Do you think that all the evil perpetuated by humanity since that day was the result of Adam and Eve failing a test? Is that what really went wrong?
No…what happened in the Garden was first Eve, and then Adam, stopped fully trusting God. The breakdown of trust is what got us in this mess, and the restoration of trust is what is needed to repair it.
How do we restore trust?
Has someone ever done anything to you that made you stop trusting them? Have you ever been able to restore your trust in them? If so, how?
Time and experience, right?
As you see they are trustworthy, your trust grows…
Mankind, through Adam, lost trust in God.
Throughout the Old Testament we see myriad cases where people continued to fail to trust God.
What was the solution?
Let’s turn to John 14:8-11:
8 Philip said to him, “Lord, show us the Father, and it is enough for us.” 9 Jesus said to him, “Have I been with you so long, and you still do not know me, Philip? Whoever has seen me has seen the Father. How can you say, ‘Show us the Father’? 10 Do you not believe that I am in the Father and the Father is in me? The words that I say to you I do not speak on my own authority, but the Father who dwells in me does his works. 11 Believe me that I am in the Father and the Father is in me, or else wbelieve on account of the works themselves.
How did the Father decide to restore trust?
He sent His Son in whom we can see the fullness of God.

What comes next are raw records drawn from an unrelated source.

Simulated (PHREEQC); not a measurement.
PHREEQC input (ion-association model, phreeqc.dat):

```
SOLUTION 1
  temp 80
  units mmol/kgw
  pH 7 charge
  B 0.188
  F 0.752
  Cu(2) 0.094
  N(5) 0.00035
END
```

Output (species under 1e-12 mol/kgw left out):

Why should we care what Jesus did? So we can say what a friend of mine has said:
I believe that the most important of all Christian beliefs is the one that brings joy and assurance to God’s friends everywhere — the truth about our Heavenly Father that was confirmed at such cost by the life and death of His Son.
God is not the kind of person His enemies have made Him out to be — arbitrary, unforgiving and severe. Jesus said, “If you have seen Me, you have seen the Father.” God is just as loving and trustworthy as His Son, just as willing to forgive and heal. Though infinite in majesty and power, our Creator is an equally gracious Person who values nothing higher than the freedom, dignity, and individuality of His intelligent creatures — that their love, their faith, their willingness to listen and obey may be freely given. He even prefers to regard us not as servants but as friends. This is the truth revealed through all the books of Scripture. This is the everlasting Good News that wins the trust and admiration of God’s loyal children throughout the universe.
Like Abraham and Moses — the ones God spoke of as His trusted friends — God’s friends today want to speak well and truly of our Heavenly Father. We covet as the highest of all commendations the words of God about Job: “He has said of Me what is right” (A. Graham Maxwell — see http://www.pinenkoll.org/)
Jesus came to show that there aren’t two God’s–the loving one who arrived as a babe in a manger, and the angry one up in Heaven joyfully striking you down for the smallest infraction:
25 “I have said these things to you in figures of speech. The hour is coming when I will no longer speak to you in figures of speech but will tell you plainly about the Father. 26 In that day you will ask in my name, and I do not say to you that I will ask the Father on your behalf; 27 for the Father himself loves you, because wyou have loved me and have believed that I came from God (John 16:25-27).
No, the Father Himself loves you, and longs to have you know plainly about Him. The truth about Him.
We should care what Jesus did so that, like Job, our Lord can say that we have “said of Me what is right.”
One final reason to care what Jesus did. In John 15:15 God Himself makes a rather incredible offer:
“15 No longer do I call you servants, for the servant does not know what his master is doing; but I have called you friends, for all that I have heard from my Father I have made known to you.”
Jesus offers you friendship! Can you name another god out there who would rather you be understanding friends than mindless servants?
The creator of everything, including you, has His hand extended in friendship to you…
But, you cannot really be His friend if you don’t trust Him…and you cannot have eternal life if you do not trust him…as a matter of fact, one of the definitions for “belief in” is “trust”–just ask my Mac’s dictionary. It is synonymous. That means I can retranslate John 20:30-31:
“Now Jesus did many other signs in the presence of the disciples, which are not written in this book; but these are written so that you may believe that Jesus is the Christ, the Son of God, and that by trusting in him you may have life in his name”
By trusting in Him (and, because of Him, the Father) you may have eternal life.
One final Scripture…
All this is done by God, who through Christ changed us from enemies into his friends and gave us the task of making others his friends also (2 Corinthians 5:18, GNB).
Why should you care what Jesus did? Because in knowing what He did you can trust God, become His friend, and make others his friends also.
Axiom — something that is accepted as true without having to prove it
Pluralism — all beliefs are equally valid
Prolegomena — the things you need to say beforehand
Relativism — your religion is true for you, my religion is true for me
Truth — that which corresponds with what actually is
Verses (in order of use)
2 Corinthians 5:18, GNB: All this is done by God, who through Christ changed us from enemies into his friends and gave us the task of making others his friends also.